Search code examples
pythongzipzlibcommon-crawl

Python's zlib doesn't work on CommonCrawl file


I was trying to unzip a file using Python's zlib and it doesn't seem to work. The file is 100MB from Common Crawl and I downloaded it as wet.gz. When I unzip it on the terminal with gunzip, everything works fine, and here're the first few lines of the output:

WARC/1.0
WARC-Type: warcinfo
WARC-Date: 2022-08-20T09:26:35Z
WARC-Filename: CC-MAIN-20220807150925-20220807180925-00000.warc.wet.gz
WARC-Record-ID: <urn:uuid:3f9035e8-8038-4239-a566-c9410b93956d>
Content-Type: application/warc-fields
Content-Length: 371

Software-Info: ia-web-commons.1.1.10-SNAPSHOT-20220804021208
Extracted-Date: Sat, 20 Aug 2022 09:26:35 GMT
robots: checked via crawler-commons 1.4-SNAPSHOT (https://github.com/crawler-commons/crawler-commons)
isPartOf: CC-MAIN-2022-33
operator: Common Crawl Admin ([email protected])
description: Wide crawl of the web for August 2022
publisher: Common Crawl



WARC/1.0
WARC-Type: conversion
WARC-Target-URI: http://100bravert.main.jp/public_html/wiki/index.php?cmd=backup&action=nowdiff&page=Game_log%2F%EF%BC%A7%EF%BC%AD%E6%9F%98&age=53
WARC-Date: 2022-08-07T15:32:56Z
WARC-Record-ID: <urn:uuid:8dd329bf-6717-4d0c-ae05-93445c59fd50>
WARC-Refers-To: <urn:uuid:1e2e972b-4273-468a-953f-28b0e45fb117>
WARC-Block-Digest: sha1:GTEJAN2GXLWBXDRNUEI3LLEHDIPJDPTU
WARC-Identified-Content-Language: jpn
Content-Type: text/plain
Content-Length: 12482

Game_log/GM柘 のバックアップの現在との差分(No.53) - PukiWiki
Game_log/GM柘 のバックアップの現在との差分(No.53)
[ トップ ] [ 新規 | 一覧 | 単語検索 | 最終更新 | ヘルプ ]
バックアップ一覧

However, when I try to use Python's gzip or zlib library, using these code examples:

# using gzip
fh = gzip.open('wet.gz', 'rb')
data = fh.read(); fh.close()

# using zlib
o = zlib.decompressobj(zlib.MAX_WBITS|16)
result = []
result = [o.decompress(open("wet.gz", "rb").read()), o.flush()]

Both of them return this:

WARC/1.0
WARC-Type: warcinfo
WARC-Date: 2022-08-20T09:26:35Z
WARC-Filename: CC-MAIN-20220807150925-20220807180925-00000.warc.wet.gz
WARC-Record-ID: <urn:uuid:3f9035e8-8038-4239-a566-c9410b93956d>
Content-Type: application/warc-fields
Content-Length: 371

Software-Info: ia-web-commons.1.1.10-SNAPSHOT-20220804021208
Extracted-Date: Sat, 20 Aug 2022 09:26:35 GMT
robots: checked via crawler-commons 1.4-SNAPSHOT (https://github.com/crawler-commons/crawler-commons)
isPartOf: CC-MAIN-2022-33
operator: Common Crawl Admin ([email protected])
description: Wide crawl of the web for August 2022
publisher: Common Crawl




​

So apparently, they can decompress the first few paragraphs just fine, but all other paragraphs below it are lost. Is this a bug in Python's zlib/gzip library?

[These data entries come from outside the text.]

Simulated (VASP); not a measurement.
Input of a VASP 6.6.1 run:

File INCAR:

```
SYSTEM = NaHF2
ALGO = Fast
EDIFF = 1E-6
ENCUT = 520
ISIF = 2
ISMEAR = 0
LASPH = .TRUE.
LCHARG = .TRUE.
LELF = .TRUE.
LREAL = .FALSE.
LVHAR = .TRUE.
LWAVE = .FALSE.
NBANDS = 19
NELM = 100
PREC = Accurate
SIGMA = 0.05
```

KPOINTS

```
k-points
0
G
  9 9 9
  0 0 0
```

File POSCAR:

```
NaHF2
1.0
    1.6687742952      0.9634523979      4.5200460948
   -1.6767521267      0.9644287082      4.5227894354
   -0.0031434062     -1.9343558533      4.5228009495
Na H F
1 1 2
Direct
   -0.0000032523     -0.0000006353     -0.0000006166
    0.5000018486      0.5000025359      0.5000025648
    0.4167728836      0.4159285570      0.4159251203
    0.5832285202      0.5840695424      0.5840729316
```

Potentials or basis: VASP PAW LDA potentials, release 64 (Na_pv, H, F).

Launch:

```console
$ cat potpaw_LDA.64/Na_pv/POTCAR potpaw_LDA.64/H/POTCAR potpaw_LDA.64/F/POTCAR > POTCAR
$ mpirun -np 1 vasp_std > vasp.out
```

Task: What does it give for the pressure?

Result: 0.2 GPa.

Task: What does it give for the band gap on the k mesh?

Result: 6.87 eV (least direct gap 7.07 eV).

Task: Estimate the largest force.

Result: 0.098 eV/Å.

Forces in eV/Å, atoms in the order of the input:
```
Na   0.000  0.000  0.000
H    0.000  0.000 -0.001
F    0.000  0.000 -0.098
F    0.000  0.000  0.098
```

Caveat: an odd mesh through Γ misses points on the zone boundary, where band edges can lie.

Edit for future readers: I've integrated the accepted answer to my Python package if you don't want to mess around:

pip install k1lib
from k1lib.imports import *
lines = cat("wet.gz", text=False, chunks=True) | unzip(text=True)
for line in lines:
    print(line)

This will read the file in binary mode chunk by chunk, unzips them incrementally, split up into multiple lines and convert them into strings.


Solution

  • Your wet.gz consists of 31,849 gzip members, concatenated. Per the gzip standard, valid gzip streams concatenated is a valid gzip stream.

    Python's decompressobj() is not automatically continuing to read and decompress the gzip members after the first. Yes, I would consider this to be a bug, since it is not complying with the gzip standard. Though this is a common failure to comply.

    The workaround is simple. Put the Python decompression in a loop, continuing to decompress until the input is consumed. o.unused_data will return the unused input leftover after decompressing the last member, for use in decompressing the next member.

    import zlib
    f = open("wet.gz", "rb")
    o = zlib.decompressobj(zlib.MAX_WBITS + 16)
    data = left = b''
    while True:
        got = f.read(32768)
        data += o.decompress(left + got)
        left = b''
        if o.eof:
            left = o.unused_data
            o = zlib.decompressobj(zlib.MAX_WBITS + 16)
        if len(got) == 0 and len(left) == 0:
            break
    f.close()
    

    (That also avoids loading the entire input into memory. For illustration, it accumulates the entire output in memory, but if possible that data should be processed as it arrives instead.)

    Python's gzip.read() works for me on wet.gz, decompressing the whole thing. Perhaps you have an older version of Python.